By Jay Kirell
Long before I joined the Army and fought in Afghanistan I watched the events unfold that lead up to the Iraq war. I watched with a sense of dread and skepticism because somewhere, deep down inside, this whole mess felt wrong.
I always had a healthy distrust of President Bush, a distrust many on the left shared, because of the way he came into office back in 2000. While I’m not going to say that clouded the judgment of many liberals on Bush’s motives for Iraq, it certainly didn’t help when the drum beats of war seemingly started up out of nowhere back in 2002.
We were still fresh from 911. Troops had been sent over into the mountains of Afghanistan only a year earlier. We seemingly had no grip on Osama bin Laden. For the life of me I couldn’t understand the thinking behind invading Iraq. It was literally one of the few countries not making noise following the 911 attacks.
Besides that, it seemed that invasion was the verdict decided upon in the media long before a trial commenced that presented any supporting evidence. Fox News was especially effective in turning public opinion in favor of the war, with other news outlets each contributing (in smaller degrees) to the narrative that an invasion was inevitable because “911 changed everything.” Even on MSNBC, Chris Matthews was in full-on cheerleader mode, something many liberals with long-term memories haven’t forgotten.
It was in this environment that I, along with a few hundred thousand others, marched in Manhattan one weekend in February, before the bombs dropped in 2003. It was the most people I had ever seen in one place at one time.
It was also part of a larger, world-wide protest that drew an estimated 6 to 10 million people, from 60 countries in what was called the largest protest event ever in human history. All of them outraged at the thought of war, and nearly all expecting it to carry on regardless of their cries. After all, the anti-war movement doesn’t have the greatest success rate.
Ten years later, on the eve of yet another military action against a middle-eastern country – Syria, many are asking – where are those 6-10 million now?
Well, allow me to answer this way:
We are still here. But not all of us who protested in 2003 are feeling the same vibe in 2013 that we did in 2003. Some are still continuing the fight against all foreign incursions, but not all.

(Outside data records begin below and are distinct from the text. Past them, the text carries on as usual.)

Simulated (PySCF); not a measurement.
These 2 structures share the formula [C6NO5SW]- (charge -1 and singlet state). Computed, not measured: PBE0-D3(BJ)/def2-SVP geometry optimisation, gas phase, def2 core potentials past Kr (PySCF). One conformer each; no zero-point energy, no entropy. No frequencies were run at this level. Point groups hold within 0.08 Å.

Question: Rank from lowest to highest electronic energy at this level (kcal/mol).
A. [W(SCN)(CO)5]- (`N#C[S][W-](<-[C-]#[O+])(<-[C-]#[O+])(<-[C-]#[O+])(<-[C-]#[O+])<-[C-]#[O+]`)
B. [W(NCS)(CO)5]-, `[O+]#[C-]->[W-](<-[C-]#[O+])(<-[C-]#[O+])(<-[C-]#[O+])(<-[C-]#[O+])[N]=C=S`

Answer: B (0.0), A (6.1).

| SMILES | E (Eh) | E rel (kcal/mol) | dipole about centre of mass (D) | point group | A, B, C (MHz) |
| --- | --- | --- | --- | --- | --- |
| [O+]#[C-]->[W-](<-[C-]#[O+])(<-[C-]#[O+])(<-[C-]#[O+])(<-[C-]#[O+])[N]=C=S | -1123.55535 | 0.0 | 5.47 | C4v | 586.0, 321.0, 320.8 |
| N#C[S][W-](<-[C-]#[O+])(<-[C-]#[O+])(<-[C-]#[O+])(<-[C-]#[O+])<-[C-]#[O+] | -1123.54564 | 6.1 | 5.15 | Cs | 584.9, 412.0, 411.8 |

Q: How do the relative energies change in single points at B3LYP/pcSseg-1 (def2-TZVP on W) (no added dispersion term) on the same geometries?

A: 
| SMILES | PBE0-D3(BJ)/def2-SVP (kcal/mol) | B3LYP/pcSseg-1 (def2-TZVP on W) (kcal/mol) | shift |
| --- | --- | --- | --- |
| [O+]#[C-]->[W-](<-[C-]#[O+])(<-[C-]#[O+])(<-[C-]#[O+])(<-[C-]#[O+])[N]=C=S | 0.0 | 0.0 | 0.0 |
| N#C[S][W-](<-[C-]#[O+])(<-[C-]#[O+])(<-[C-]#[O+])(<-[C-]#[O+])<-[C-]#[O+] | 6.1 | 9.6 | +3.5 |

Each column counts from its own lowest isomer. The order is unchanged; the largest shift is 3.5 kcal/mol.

This is for many reasons, and while I can’t speak for the entire anti-war movement, these are the reasons I’m not in the streets:
1. Syria doesn’t look like a bombing campaign followed by a massive land invasion and occupation.
2. The United States is joining other nations in planning action, not pulling and twisting the arms of allies.
3. Syria actually used WMD against its own people, and so far nothing seems to indicate this was a one-time event.
4. There doesn’t seem to be a financial (oil) motive behind any military action against Syria.
Some will look at that list and laugh – say the anti-war left is hypocritical and just didn’t like Bush and that’s why we’re not as loud as a decade ago.
Yeah, we didn’t like Bush. And it’s probably true that if Bush was planning an invasion of Syria we would be more skeptical and there might even be a noticeably-sized protest or two.
There should be no shame in admitting that. Bush earned that distrust and animosity when he concocted the Iraq war out of thin air in the first place. When he was dragged kicking and screaming to the UN with thin-to-completely non-credible evidence of Iraq’s weapons program. When he told the world if you didn’t support his invasion then you supported the terrorists. When he and the rest of the conservative political and media establishment did their best to tar the anti-war left as anti-American.
So one can’t simply expect the anti-war left to treat Bush and Obama as equals when Obama has done damn near everything humanely possible to avoid following in the swaggering footsteps of his predecessor.
From ending Iraq, to winding down Afghanistan, to leading from behind on Libya, to killing Osama bin Laden with a war plan that assured the least amount of casualties; Obama has consistently flexed America’s power as gingerly as can be expected in a post-911 world where the only frame of reference for a president is George W. Bush and his litany of mistakes.
So in regards to Syria, (and for that matter drones and other icky war stuff) while the anti-war left is probably not jumping up and down with excitement at the thought of an aerial bombardment, it has remained silent out of respect for a man many of them voted for. A man they still look to as someone who shares the idea that military action is not something to be taken lightly. Someone they whose judgment they trust and who seems to wrestle with questions of military action longer than may of his predecessors.
Should that trust be broken with a botched Syria intervention, expect what’s been a silent anti-war movement to speak up. Until then, the anti-war left is where it has been the last five years – observing its president be an improvement over the last one.
For a movement that boasts a lifetime record of 0-for-everything, that’ll do for now.